I think it is better to post than not so long as you can provide some substance (not just a one-liner). You should acknowledge the lack of sources, and if you intend to add them within a reasonable amount of time (say a day) you should say that. If you're planning to add them "when you get around to it", which could be a while, then it is IMO better not to make the offer, because your saying so may cause others to decide they don't have to.
The problem with just posting a one-liner is that the answer probably needs more than just a citation; it needs that and a summary, because few questions are cut-and-dried (especially ones that make it to this site). By posting a too-terse answer and inviting others to provide the source, you give the impression (presumably unintended) of "staking out" the answer; if somebody else posts a sourced answer saying the same thing, it could lead to some minor bad feelings. (I know we shouldn't worry about reputation, but people do notice it and it's a key feature of SE.) If you provide a good answer and perhaps even an idea of where you might have heard it, then someone filling in the citation for you is -- comparatively speaking -- not doing a lot of the work. It's the same as when someone edits another's answer to fix typos or clear up ambiguities or formatting or the like; it's a small thing that we all happily do to make the site better, and nobody worries about somebody else "profiting" from his work.

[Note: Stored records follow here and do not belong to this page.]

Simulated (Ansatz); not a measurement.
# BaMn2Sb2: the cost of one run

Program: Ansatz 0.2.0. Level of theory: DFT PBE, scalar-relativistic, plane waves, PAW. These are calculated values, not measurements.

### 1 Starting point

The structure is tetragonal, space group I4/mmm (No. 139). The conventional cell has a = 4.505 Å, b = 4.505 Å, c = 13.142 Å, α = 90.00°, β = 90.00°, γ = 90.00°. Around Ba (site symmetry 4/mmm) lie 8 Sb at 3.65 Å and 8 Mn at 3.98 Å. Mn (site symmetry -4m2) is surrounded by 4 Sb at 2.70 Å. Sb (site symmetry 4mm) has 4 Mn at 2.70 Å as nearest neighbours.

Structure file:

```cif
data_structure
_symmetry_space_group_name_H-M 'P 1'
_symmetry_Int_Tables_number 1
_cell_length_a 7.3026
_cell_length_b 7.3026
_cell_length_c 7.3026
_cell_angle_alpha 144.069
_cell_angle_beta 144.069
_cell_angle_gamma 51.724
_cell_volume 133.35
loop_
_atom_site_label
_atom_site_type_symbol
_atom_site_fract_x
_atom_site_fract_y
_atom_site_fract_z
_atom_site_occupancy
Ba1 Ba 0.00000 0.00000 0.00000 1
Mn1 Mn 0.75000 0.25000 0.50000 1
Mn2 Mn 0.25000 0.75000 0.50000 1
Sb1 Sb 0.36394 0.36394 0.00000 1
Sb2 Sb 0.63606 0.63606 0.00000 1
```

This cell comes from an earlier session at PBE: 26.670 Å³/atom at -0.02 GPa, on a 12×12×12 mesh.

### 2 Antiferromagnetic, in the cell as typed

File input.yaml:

So if all you can post is a terse pointer ("see Eruvin 13" or "Rambam Hilchot Teshuva covers this" or "(link)", etc), IMO it's better to post that as a comment. That way you provide what information you have but you leave it clear that the question is awaiting a real answer. Anybody -- the OP, another user, or you at a later time -- can then take that information and develop it into an answer, at which point the comment is obsolete.